Varun Madhavan,Amal S Sebastian,Bharath Ramsundar,Venkatasubramanian Viswanathan
Abstract:In this work, we describe a novel approach to building a neural PDE solver leveraging recent advances in transformer based neural network architectures. Our model can provide solutions for different values of PDE parameters without any need for retraining the network. The training is carried out in a self-supervised manner, similar to pretraining approaches applied in language and vision tasks. We hypothesize that the model is in effect learning a family of operators (for multiple parameters) mapping the initial condition to the solution of the PDE at any future time step t. We compare this approach with the Fourier Neural Operator (FNO), and demonstrate that it can generalize over the space of PDE parameters, despite having a higher prediction error for individual parameter values compared to the FNO. We show that performance on a specific parameter can be improved by finetuning the model with very small amounts of data. We also demonstrate that the model scales with data as well as model size.
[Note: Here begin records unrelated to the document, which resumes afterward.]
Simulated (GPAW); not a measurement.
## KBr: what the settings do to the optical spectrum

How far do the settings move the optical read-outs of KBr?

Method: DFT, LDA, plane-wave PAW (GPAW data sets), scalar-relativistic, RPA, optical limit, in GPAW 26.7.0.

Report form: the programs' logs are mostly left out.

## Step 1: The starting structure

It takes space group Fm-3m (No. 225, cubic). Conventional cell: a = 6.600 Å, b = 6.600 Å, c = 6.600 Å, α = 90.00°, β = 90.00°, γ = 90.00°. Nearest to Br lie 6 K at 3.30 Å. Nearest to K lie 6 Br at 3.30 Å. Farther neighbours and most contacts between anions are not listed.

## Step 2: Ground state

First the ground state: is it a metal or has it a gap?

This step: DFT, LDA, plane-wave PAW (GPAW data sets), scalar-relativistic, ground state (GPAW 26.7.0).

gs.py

What problem does this paper attempt to address?
This paper proposes a new approach that utilizes the Transformer architecture to construct a neural network solver for partial differential equations (PDEs). Traditional methods can be computationally expensive when dealing with real-time and large-scale applications due to various factors such as the size of the discrete system, physical complexity, and solver selection. In recent years, machine learning-based PDE solvers have been able to provide similar accuracy at faster speeds, but they are still limited to solving for fixed parameter values.
The main issue addressed in this paper is solving the existing problem where models cannot accurately provide solutions for PDE parameters outside of the training distribution without retraining the network from scratch. In this research, the authors employ a self-supervised pre-training method similar to those used in language and vision tasks, assuming that the model is effectively learning a mapping operation from the initial conditions to the future time-step solutions of the PDE.
Compared to Fourier Neural Operator (FNO), although this model has higher prediction errors for individual parameter values, it can generalize better to the PDE parameter space. By fine-tuning with a small amount of specific parameter data, the model's performance on specific parameters can be improved. Additionally, the study found that the model's performance improves with increasing data volume and model size, which aligns with the general trend of the Transformer architecture.
In the experimental section, the authors demonstrate the performance of the model on multiple systems such as one-dimensional transport equation, one-dimensional viscous Burgers equation, and two-dimensional compressible Navier-Stokes equation, and compare it with FNO. The results show that although the average error is higher, PDE Transformer is able to generalize to a wide range of parameters and can significantly improve prediction performance for new parameters through fine-tuning. However, for certain systems like the one-dimensional transport equation and the two-dimensional compressible Navier-Stokes equation, the model's performance in the "out-of-domain" settings is not ideal, possibly due to the accumulation of errors in autoregressive prediction and underfitting issues.
In conclusion, the problem addressed in this paper is to create a neural PDE solver that can generalize to different PDE parameters. By employing pre-training and fine-tuning strategies, the model is able to quickly adapt to new parameters when needed, reducing the need for extensive retraining data.